Starbucks (NASDAQ:SBUX) reports earnings after the market closes on Thursday, Jan. 24. Here's what you need to watch for in the results.

Expectations, meet reality
The first question that tends to dominate in the moments after earnings come out is whether the company met the Street's expectations. Analysts see the coffee giant booking $0.57 a share in profits, on $3.84 billion in revenue. That would represent 14% higher earnings and a 12% sales bump.

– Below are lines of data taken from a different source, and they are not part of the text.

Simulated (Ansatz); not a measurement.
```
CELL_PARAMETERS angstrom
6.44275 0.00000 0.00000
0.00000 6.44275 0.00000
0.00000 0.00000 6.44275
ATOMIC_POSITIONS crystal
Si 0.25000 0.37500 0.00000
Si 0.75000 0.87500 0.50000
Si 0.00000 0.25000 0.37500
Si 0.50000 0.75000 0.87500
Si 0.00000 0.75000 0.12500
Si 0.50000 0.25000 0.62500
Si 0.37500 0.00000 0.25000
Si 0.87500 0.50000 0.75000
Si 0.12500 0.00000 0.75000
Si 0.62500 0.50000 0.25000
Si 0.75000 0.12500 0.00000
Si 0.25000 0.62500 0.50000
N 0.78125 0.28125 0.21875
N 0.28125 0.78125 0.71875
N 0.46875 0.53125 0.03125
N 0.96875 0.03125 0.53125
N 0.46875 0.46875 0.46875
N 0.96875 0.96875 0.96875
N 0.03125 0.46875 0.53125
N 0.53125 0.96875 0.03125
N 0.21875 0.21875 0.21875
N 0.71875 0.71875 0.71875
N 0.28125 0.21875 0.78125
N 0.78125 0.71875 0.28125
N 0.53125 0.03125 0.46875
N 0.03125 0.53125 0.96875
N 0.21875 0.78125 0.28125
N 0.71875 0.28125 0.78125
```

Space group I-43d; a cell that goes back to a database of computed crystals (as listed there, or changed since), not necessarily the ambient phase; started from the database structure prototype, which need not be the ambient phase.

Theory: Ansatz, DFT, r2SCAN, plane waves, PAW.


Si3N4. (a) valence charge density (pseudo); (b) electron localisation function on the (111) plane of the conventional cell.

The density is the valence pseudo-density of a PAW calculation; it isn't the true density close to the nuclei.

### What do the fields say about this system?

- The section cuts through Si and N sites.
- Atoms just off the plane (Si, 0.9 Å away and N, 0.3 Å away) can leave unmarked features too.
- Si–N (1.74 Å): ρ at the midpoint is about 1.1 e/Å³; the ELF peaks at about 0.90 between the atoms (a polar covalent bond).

By comparison, Starbucks turned in 16% revenue growth and 11% earnings growth in the equivalent quarter last year. But that performance was powered by a scorching 9% bump in comparable-store sales. Comps are trending a bit lower lately -- 7% last quarter -- and so a repeat performance at that level is unlikely.

Verismo, meet the market
Starbucks introduced its Verismo home-brewing coffee system this holiday season. And with it, the company is taking aim at the profitable single-serve coffee market now dominated by Green Mountain Coffee Roasters (NASDAQ:GMCR.DL) and its uber-popular Keurig machine.

Green Mountain's crazy sales growth has come back down to earth recently, falling to 33% from the 75% it booked for much of 2011. But that doesn't mean the market will be easy pickings for Starbucks. In fact, discounts over the holiday season suggest that Verismo sales might be less than brisk. We'll find out when Starbucks updates investors on the machine's sales momentum.

Ambitious growth
Starbucks announced aggressive growth plans last month. Those include:

  • Opening new stores -- 3,000 new stores in the Americas region over the next five years, including more than 1,500 in the United States.
  • Selling more packaged goods -- the packaged goods segment, where Starbucks brands are sold at retailers, turned in $1.3 billion in revenue last year. And the company expects it to eventually "rival Starbucks retail store portfolio in terms of size and profitability."
  • Transforming the tea industry -- attack the $40 billion global tea market, armed with its new acquisition of Teavana.

Investors will get a critical update on those growth plans. Key to the company's store expansion, for example, will be the comparable sales growth it reports in the U.S. market. Those comps need to stay in the high single digits to justify Starbucks' lofty store expansion goals.